Scene: A London road, camera tracks a black VW, shot from a helicopter ... or, because of the budget, the top of a very high building. Inside, the occupants of the VW are making a terrifying descent into madness.
They are young parents taking the cherubic child in the back to be babysat by his uncle Art. Last time Art babysat, there was an unfortunate accident with an axe. And anything could happen this time as well, because Art's life is My Life In Film, just about the funniest thing on television right now.
My Life in Film (TV One, Friday, 10.10pm) centres around the extremely banal existence of Art (Kris Marshall), who lives in a flat with his perennially sunny Welsh friend, Jones. Art is a self-absorbed, arrogant yet not overly bright independent low-budget film-maker, who sees the world in terms of every movie he's ever watched. He has a co-dependent relationship with Jones, but, to Art's disgust, Jones has a new girlfriend, Beth. Or cough-Beth, because Art is unable to say her name, such is his disdain for this usurper.
My Life in Film, made by Mark Chappell for BBC3, is a terrific example of how music can manipulate mood. The babysitting episode, with the child tricycling alone through the flat, unexplained (to Art) door-knockings, footsteps on the roof and Art toiling paranoically on a script so scary you have to keep the lights on, was ratcheted up with manic strings going off the scale when actually, whatever was going on was inside Art's manic imagination.
The climax, with an overflowing tub filled with red bath oil (a blood bath!), a TV aerial and, yes, an axe, was The Omen, The Shining and Art's hatred for Beth all rolled into one brilliantly timed disaster.
A week later, Art was on his fifth attempt at getting his driving licence, simultaneously plotting a new script, high on concept, low on everything else ... except balls. Cue, tinny Top Gun guitar and shrill 80s muzak throughout, as Art attended the Best of the Best Motor School and met the instructor, the girl of his lurid dreams.
Strangely, she liked him too. Not a reaction he's used to, of course. When she says, "See you tomorrow," he replies, "You want to?" "In class," she responds.
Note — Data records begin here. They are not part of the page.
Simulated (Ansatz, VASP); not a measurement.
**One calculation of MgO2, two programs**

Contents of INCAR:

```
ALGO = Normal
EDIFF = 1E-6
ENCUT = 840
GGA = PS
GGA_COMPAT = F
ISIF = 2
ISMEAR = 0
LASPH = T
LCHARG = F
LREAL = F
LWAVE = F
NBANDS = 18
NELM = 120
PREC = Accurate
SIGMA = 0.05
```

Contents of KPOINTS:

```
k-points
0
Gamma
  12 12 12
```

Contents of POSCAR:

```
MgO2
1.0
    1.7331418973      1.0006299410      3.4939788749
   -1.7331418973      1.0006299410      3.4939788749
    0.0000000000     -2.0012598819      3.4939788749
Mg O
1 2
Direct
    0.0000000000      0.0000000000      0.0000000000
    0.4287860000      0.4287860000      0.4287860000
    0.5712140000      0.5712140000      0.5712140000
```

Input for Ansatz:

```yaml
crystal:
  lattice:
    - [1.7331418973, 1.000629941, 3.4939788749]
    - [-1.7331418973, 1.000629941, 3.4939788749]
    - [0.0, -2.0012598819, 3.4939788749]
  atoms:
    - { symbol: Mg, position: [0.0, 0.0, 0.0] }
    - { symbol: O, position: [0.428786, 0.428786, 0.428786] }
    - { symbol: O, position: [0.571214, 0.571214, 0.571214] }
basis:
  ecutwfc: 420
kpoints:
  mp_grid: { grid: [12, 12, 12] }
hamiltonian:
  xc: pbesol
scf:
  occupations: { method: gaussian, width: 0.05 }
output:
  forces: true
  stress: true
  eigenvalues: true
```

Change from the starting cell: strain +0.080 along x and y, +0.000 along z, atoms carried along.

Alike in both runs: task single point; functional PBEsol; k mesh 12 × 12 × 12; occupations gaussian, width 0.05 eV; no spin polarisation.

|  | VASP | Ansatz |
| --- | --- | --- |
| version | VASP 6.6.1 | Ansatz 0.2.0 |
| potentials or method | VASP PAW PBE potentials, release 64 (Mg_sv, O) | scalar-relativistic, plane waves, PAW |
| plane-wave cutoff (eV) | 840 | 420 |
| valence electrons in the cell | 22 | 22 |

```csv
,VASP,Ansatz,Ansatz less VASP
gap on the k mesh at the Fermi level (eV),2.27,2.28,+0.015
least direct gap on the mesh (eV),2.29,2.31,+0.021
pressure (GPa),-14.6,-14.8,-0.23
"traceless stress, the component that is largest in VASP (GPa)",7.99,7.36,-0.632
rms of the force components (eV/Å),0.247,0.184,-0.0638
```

She did have an excellent technique in helping him to visualise the perfect parallel park, but Art continued to stall. As he explained to Jones, "I'm in a relationship with my work. I want a woman who's unattainable."
Coming up, Art's world through the lens of Shallow Grave, Nine and a Half Weeks and Butch Cassidy and the Sundance Kid - variously involving a small amount of money found in the sofa, a wedding video and Art's desperate moves to find some rent money. Not to be missed.
Spookily - or was it? - the night after the Top Gun-on-four-wheels episode, Tom Cruise, the original purveyor of that pile of 80s crud, was on Parkinson (TV One, Saturday, 8.30pm) to promote Collateral, indicating that this show was at least a couple of years old. Truly a man whose life has been made in film, Cruise quickly steered the conversation into a promotion of Scientology, which he believes to be a cure for the woes of dyslexia, ADHD, drug addiction and alcoholism. All other science is rubbish, and his remarkable life proves it.
What a bore. Cruise's more recent behaviour - Katie Holmes, couch-leaping and angry declarations on post-natal depression - have not been greeted warmly, but this is a man living in the bubble of celebrity, following a tightly controlled script devised by L. Ron Hubbard.
Of the two, Art's version of a life in film is far more endearing.